Question

help me i will medal

Answer 1

Carla conducted an experiment to determine if the there is a difference in mean body temperature for men and women. She found that the mean body temperature for men in the sample was 97.1 with a population standard deviation of 0.51 and the mean body temperature for women in the sample was 98.2 with a population standard deviation of 0.57.

Assuming the population of body temperatures for men and women is normally distributed, calculate the 95% confidence interval and the margin of error for the mean body temperature for both men and women. Using complete sentences, explain what these confidence intervals mean in the context of the problem.

Answer 2

@mathmate

Answer 3

@jigglypuff314

Answer 4

this is what i know:
The confidence interval for means depends on the standard error of the mean, SE = population SD divided by sqrt(number of samples making up the mean).

So the symmetric 95% confidence interval for each gender, men and women, will be [mean +- 1.96 SD/sqrt(number of samples)]

Answer 5

So what values are you missing from the problem?

Answer 6

I'm just confused from there on

Answer 7

i need to calculate the 95% ci and margin of error

Answer 8

So what is your sample size?

Answer 9

97.1 for men
98.2 for women

Answer 10

Those are the means.

Answer 11

so then whats the sample size

Answer 12

They haven't given that to you? Or a margin of error?

Answer 13

no.. all they gave me is above...

Answer 14

Carla conducted an experiment to determine if the there is a difference in mean body temperature for men and women. She found that the mean body temperature for men in the sample was 97.1 with a population standard deviation of 0.51 and the mean body temperature for women in the sample was 98.2 with a population standard deviation of 0.57.

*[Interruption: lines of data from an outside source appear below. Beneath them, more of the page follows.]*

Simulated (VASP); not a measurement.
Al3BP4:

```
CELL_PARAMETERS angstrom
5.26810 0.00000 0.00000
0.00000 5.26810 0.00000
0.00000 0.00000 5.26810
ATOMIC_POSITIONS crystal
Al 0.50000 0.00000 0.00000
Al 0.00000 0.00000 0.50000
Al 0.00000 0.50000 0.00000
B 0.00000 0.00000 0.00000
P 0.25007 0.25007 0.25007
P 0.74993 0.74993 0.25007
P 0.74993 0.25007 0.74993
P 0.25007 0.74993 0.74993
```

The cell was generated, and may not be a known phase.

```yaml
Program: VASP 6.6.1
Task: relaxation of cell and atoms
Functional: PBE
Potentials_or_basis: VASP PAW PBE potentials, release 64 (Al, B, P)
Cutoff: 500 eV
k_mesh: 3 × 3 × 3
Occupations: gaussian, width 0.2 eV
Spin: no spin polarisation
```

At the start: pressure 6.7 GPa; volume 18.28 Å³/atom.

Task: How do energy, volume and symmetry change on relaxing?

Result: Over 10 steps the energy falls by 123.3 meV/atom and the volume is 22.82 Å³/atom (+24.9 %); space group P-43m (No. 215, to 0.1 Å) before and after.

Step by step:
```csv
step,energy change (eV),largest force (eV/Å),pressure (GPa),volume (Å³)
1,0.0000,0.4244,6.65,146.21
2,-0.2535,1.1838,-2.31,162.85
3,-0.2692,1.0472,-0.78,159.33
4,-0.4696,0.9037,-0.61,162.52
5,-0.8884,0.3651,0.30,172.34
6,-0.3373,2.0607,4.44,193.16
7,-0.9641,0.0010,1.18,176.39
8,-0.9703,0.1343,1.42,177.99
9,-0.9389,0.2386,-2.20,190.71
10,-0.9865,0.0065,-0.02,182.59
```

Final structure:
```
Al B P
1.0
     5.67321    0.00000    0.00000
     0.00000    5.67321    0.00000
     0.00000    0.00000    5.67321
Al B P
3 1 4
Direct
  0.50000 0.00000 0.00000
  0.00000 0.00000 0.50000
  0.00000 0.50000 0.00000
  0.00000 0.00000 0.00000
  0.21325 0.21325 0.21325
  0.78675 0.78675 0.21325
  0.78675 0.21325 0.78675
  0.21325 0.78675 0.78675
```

Assuming the population of body temperatures for men and women is normally distributed, calculate the 95% confidence interval and the margin of error for the mean body temperature for both men and women. Using complete sentences, explain what these confidence intervals mean in the context of the problem.

Answer 15

Then just solve it without the sample size.

Answer 16

how

Answer 17

\[97.1\pm 1.96\times(0.51)\]

Answer 18

soo… 97.1 +- 0.99 ??

Answer 19

yup.

Answer 20

what about the other 1/2 of the question tho? it asked for margin of error and 95% ci

Answer 21

the margin of error for men is the .99 you calculated.

Answer 22

you do the same thing to calculate the m.o.e for the women

Answer 23

the CI for the women would be \[98.2\pm (1.96*.57)\]

Answer 24

so the m.o.e would be??

Answer 25

yes okay I get that now thank u 98.2 +- 1.11

Answer 26

got it!

Answer 27

do u know how to do the 95 % confidence interval

Answer 28

98.2±(1.96∗.57) = (97.0828, 99.3172)

Answer 29

That's your 95% CI for the women.

Answer 30

The confidence interval is the mean +- margin of error.

Answer 31

margin of error = z* x (std. error)

Answer 32

std. error = std. deviation / (sqr. root of sample size)

Answer 33

ohhhh okay so for men it would be 98.2 +- 1.11= what

Answer 34

That would be for women

Answer 35

Men would be 97.1 +- 0.99

Answer 36

ooooohh thank u

Answer 37

no problem!